A few other parts that made no sense. How was Lottie able to spend “all afternoon” finding Noodle’s mother when they only escaped Slugworth’s clutches a few minutes prior? How, when, and with what was Wonka able to build and scale the automated “scrub scrub” machine such that one dog could power an entire day’s work for the full team without Scrubitt and Bleacher noticing? What resources does Willy even have at his disposal with his travel factory that somehow contains “liquid sunlight” and endless power?
More broadly, the film fails from a lack of motivation. It feels like the percentage of films based on recycled IP—sequels, prequels, adaptions, remakes, franchises, etc.—swells higher each year. I worry about an industry that has become so formulaic and lazy that it can’t produce new stories. Unfortunately, we’re not without blame—audiences keep showing up to the box office to chow down on whatever microwaved slosh Kevin Feige or Warner Brothers drops on our plate, bones and all.

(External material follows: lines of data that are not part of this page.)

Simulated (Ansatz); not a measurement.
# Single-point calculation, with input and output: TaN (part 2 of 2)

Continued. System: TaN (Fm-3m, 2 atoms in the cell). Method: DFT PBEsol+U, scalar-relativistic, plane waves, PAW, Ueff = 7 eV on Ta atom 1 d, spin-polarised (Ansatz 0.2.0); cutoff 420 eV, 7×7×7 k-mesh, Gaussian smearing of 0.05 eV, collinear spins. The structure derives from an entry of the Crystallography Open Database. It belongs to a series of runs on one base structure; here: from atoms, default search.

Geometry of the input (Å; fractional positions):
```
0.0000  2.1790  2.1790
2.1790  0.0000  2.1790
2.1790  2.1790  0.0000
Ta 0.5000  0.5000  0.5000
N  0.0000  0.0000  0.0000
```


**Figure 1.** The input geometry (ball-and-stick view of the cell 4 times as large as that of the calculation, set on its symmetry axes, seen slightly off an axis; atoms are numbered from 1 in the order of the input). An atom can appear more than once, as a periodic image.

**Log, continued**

For additional context, Richard Brody is the oft-lamented, occasionally brilliant chief film critic of The New Yorker.
Also Phil Wang, who apparently broke his arm in the production process.
I’m sorry Hugh. First that horrific interview, now this?
There are better Roald Dahl adaptions from this year—Wes Anderson recently released four short films based on Dahl stories, which you can find on Netflix.